Tuesday, April 5, 2011

My First Bridal Nightmare (431 Days to Go)

So Sunday's plan more or less completely fell apart.  Oh well.  I think that Jeff and I needed the day to stay home and watch movies more anyway.  My knitting class has now been tentatively rescheduled for Palm Sunday.  Good thing I'm not super religious.

Saturday he had to go back into the shop to work since his dad had to be in the pool with students, so both my FMIL and I kept Jeff company and made sure he didn't over exert himself trying to grab inventory from top shelves.  The last thing we needed was for him to pull his stitches after only a day.

Kohls.com
After we got the shop closed up mid-afternoon, my FMIL and went shopping for the rest of the afternoon until dinner time.  Almost 95% of that time we spent at Kohl's because she a) had a coupon and b) she cannot pass up good sales.  Since I'm still relatively fresh out of school and my current job requires quite the opposite, I don't have much of a professional wardrobe; so together she and I pulled together a nice blazer outfit with a couple of different shirts.  I really liked the blazer (pictured right) because it was so versatile which I thought was incredibly important when just starting to build my wardrobe. Pretty much everything that I bought was Apt 9 brand which was incredibly youthful and vibrant in the color selection.  I never really felt like I was looking at anything that was frumpy or too old for me despite the fact that I'm a little too big to fit into juniors or misses anymore.  I blame the linebacker shoulders I inherited from my father's side of the family.

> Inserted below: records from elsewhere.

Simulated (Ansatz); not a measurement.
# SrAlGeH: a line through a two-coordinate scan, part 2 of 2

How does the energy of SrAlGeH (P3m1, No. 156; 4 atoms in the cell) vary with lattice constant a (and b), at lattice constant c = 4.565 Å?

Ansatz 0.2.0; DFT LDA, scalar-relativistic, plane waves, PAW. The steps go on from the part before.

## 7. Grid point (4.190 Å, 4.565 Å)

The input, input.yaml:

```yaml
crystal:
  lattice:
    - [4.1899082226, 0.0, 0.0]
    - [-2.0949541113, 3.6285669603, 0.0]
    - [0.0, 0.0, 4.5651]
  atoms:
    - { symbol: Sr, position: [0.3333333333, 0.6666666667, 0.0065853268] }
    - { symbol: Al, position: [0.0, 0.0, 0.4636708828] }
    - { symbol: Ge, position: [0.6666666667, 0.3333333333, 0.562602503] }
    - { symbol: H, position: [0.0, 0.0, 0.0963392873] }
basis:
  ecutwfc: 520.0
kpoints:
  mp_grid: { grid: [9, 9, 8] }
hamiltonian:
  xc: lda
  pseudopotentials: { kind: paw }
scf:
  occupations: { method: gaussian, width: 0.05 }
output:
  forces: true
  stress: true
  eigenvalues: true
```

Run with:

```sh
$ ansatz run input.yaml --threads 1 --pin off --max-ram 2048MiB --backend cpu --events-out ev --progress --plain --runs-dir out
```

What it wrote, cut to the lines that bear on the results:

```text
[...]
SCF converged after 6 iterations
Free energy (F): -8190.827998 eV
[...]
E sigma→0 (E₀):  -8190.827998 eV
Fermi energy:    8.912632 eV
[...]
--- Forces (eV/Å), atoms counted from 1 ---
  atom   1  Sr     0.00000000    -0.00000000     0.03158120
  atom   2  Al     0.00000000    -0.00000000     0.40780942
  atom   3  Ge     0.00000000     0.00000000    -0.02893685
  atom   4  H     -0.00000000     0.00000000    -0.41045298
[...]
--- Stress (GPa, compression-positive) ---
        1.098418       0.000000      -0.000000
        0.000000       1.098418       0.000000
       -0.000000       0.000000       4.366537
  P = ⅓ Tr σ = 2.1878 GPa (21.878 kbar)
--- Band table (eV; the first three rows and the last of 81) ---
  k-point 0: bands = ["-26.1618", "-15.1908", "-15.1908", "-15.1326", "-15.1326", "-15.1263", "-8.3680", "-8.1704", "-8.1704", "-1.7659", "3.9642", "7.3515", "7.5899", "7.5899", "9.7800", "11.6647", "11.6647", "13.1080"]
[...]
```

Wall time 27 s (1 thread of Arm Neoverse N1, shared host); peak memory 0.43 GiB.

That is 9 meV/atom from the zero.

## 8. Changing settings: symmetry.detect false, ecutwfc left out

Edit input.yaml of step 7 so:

But it was interesting shopping with my FMIL because I haven't often enjoyed shopping at all. I'm the type of person that prefers to go by myself, try stuff on and get out.  Mostly because my girlfriends have never really had the time that we could get together for shopping trips or even when we do, I feel rushed when looking for myself.  That and shopping with my own mother is difficult because she already has preconceived notions of what I should like and wear.  Typically these don't match up with reality.  I grew up in a town where fashion is about 2-3 years behind and once I moved to Pittsburgh, I was determined to not let that be the case any longer.  I'm not too far out into crazy fashion (like Lady Gaga) but I certainly don't like bells and penguins to decorate my sweaters in the winter.  So hopefully I'll soon have a job interview and a career to go along with the new wardrobe that's underway.

But Saturday night was, well, interesting.  Jeff slept in a recliner in the living room in order to minimize how much he moved around because of his wrist and after a year, I no longer sleep as well in bed alone.  So I was tossing and turning which has pretty much been the case for both of us since he broke his wrist.  Well, that night I had an incredibly vivid dream about our wedding.  Yes, my first wedding nightmare.  I dreamt that when I woke the next morning that it was our wedding day and of course, nothing was done, ordered, ready, delivered or booked.  It was just utter chaos and I went through the day from start to finish in a near panic and missed the ceremony because I was too busy trying to arrange flowers for the reception.  Basically the entire day I was just trying to keep one step ahead of everyone else that I didn't see anyone except for my MOHs and that was to give them the meager six bottles of alcohol I had for the bar which I later found out that the groomsmen drank between the ceremony and reception.

Well, eventually my tossing and turning woke me up and when I fell back asleep I dreamt that I was telling Jeff all about my dream.  We then walked through the whole dream together watching myself flounder about aimlessly and helplessly.  It was an extremely weird out of body experience for a dream inside a dream.  Well, when I finally woke up Sunday morning, Jeff had moved back to the bed at some point and I started to tell him about my weird dream and then paused half afraid that I was about to re-experience the whole damn thing a third time.  I even went so far as to make him pinch me.  It feels like it's way too soon for me start having wedding nightmares.